Another kind of transition that takes place is the realization of a shared, common humanity or underlying relatedness, which can occur as a result of or during a particular interaction or conversation. This is another joyful experience because when this transition is recognized, it seems a theology of intrinsic dignity at the root of the Catholic Worker becomes a reality.  During some dinners in which the women are open to dialogue and seem to have peaceful spirits, I sense a transformation in which a group of Africans, Americans, Swedes, homeless persons, Catholics, and Sikhs, are united simply as humans, around a dinner table, all with common desires and feelings.  Usually this sense of underlying relatedness manifests when the women are discussing a topic to which they can all relate and contribute.  Usually when we talk about food, children, and childhood, the women seem to desire to openly share their experiences and to affirm each other.  Everyone has something to share about how to prepare their favorite foods, their culinary preferences, their childhood memories, how they were parented, and experiences parenting their own child.

Though the women often communicate feelings of annoyance that they have to participate in house dinners, I have found that coming together for a meal each night is an opportunity for a celebration, as it is often where I have found I can make these transitions and choices to respect differences and to recognize commonalities, both of which are a source of joy.  Vanier writes, “celebration creates unity in the community, and also flows from it” (199).  When the women are respecting each other’s differences, or discussing shared experiences with each other, a kind of celebration takes place, as it seems the unity of the community is affirmed.  Moods and feelings relax, the women laugh and joke with each other, and common experiences are recognized.

Vanier writes that the celebration of a community finds its fullest expression in shared meals, recalling that the words “companion” and “to accompany” have their roots in cum pane which means to share bread or food in Latin.  He also cites Aristotle, who stated that “for two people to be friends, they must eat a sack of salt together; they must share many meals (199).”  Choosing to make the “transition,” to see another as a member of the same body, and to respect another’s differences, is something that certainly must be done over and over again; as making a full transition resulting in recognition of the treasure that is another person can take time.  Not surprisingly, many of the moments of joy that I have experienced with the women have happened during a shared meal when it was least expected, after so many ordinary meals of slow conversation, subdued spirits, or energy focused solely on the children.  The table itself is a place of solidarity in which all those who sit around it are leveled by the common food and common table.

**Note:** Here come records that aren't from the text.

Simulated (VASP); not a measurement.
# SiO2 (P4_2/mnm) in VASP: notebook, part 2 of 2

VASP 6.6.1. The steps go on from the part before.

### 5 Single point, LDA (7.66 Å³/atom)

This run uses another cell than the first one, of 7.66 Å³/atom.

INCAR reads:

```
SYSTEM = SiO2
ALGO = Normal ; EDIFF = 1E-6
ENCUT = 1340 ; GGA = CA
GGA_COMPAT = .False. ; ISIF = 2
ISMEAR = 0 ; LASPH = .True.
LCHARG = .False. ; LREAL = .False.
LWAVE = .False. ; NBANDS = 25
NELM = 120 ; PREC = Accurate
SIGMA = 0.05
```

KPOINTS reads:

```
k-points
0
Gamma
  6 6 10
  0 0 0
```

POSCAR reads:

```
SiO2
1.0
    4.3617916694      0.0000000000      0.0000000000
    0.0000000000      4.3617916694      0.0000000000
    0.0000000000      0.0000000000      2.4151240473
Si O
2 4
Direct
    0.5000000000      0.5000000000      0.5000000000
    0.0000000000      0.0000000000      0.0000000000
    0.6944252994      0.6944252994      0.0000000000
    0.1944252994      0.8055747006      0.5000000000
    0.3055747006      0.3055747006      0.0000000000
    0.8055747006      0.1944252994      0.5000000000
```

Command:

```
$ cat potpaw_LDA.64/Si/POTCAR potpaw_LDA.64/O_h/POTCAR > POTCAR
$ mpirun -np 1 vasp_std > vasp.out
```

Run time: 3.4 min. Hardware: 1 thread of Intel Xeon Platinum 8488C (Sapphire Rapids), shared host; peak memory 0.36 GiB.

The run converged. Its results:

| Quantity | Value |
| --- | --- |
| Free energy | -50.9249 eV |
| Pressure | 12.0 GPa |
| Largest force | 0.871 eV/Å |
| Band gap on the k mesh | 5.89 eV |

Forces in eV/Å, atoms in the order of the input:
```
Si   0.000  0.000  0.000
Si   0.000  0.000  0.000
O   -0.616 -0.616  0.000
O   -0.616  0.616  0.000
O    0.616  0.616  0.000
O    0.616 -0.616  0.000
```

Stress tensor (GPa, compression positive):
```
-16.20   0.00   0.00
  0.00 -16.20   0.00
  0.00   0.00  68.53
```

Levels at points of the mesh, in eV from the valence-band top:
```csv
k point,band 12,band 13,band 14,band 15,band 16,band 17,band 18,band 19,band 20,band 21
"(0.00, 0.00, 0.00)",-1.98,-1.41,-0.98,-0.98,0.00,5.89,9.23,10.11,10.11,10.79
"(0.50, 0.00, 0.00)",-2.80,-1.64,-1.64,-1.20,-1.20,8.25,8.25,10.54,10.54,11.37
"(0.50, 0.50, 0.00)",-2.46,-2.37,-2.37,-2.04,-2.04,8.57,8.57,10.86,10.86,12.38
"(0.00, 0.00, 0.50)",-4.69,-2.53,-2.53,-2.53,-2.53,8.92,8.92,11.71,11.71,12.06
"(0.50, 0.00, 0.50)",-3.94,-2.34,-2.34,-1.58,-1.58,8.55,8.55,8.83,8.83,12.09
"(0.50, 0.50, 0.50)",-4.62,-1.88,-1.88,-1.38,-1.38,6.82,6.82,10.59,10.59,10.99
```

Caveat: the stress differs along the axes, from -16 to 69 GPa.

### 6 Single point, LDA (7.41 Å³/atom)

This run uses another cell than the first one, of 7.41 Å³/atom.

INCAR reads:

Many women have told me that they find the stress they carry and the waiting they must endure to be unbearable. The community dinners are an opportunity for the women to engage with each other, and our vision for the meals is that it would be a way in which a community of support could grow over time.  Often times the community dinners are quite difficult or chaotic, but sometimes there are these fleeting moments in which our vision manifests itself.   Vanier describes celebration as a “song of hope;” I hope the women find these moments to be their hopeful song in the same way that it has become mine.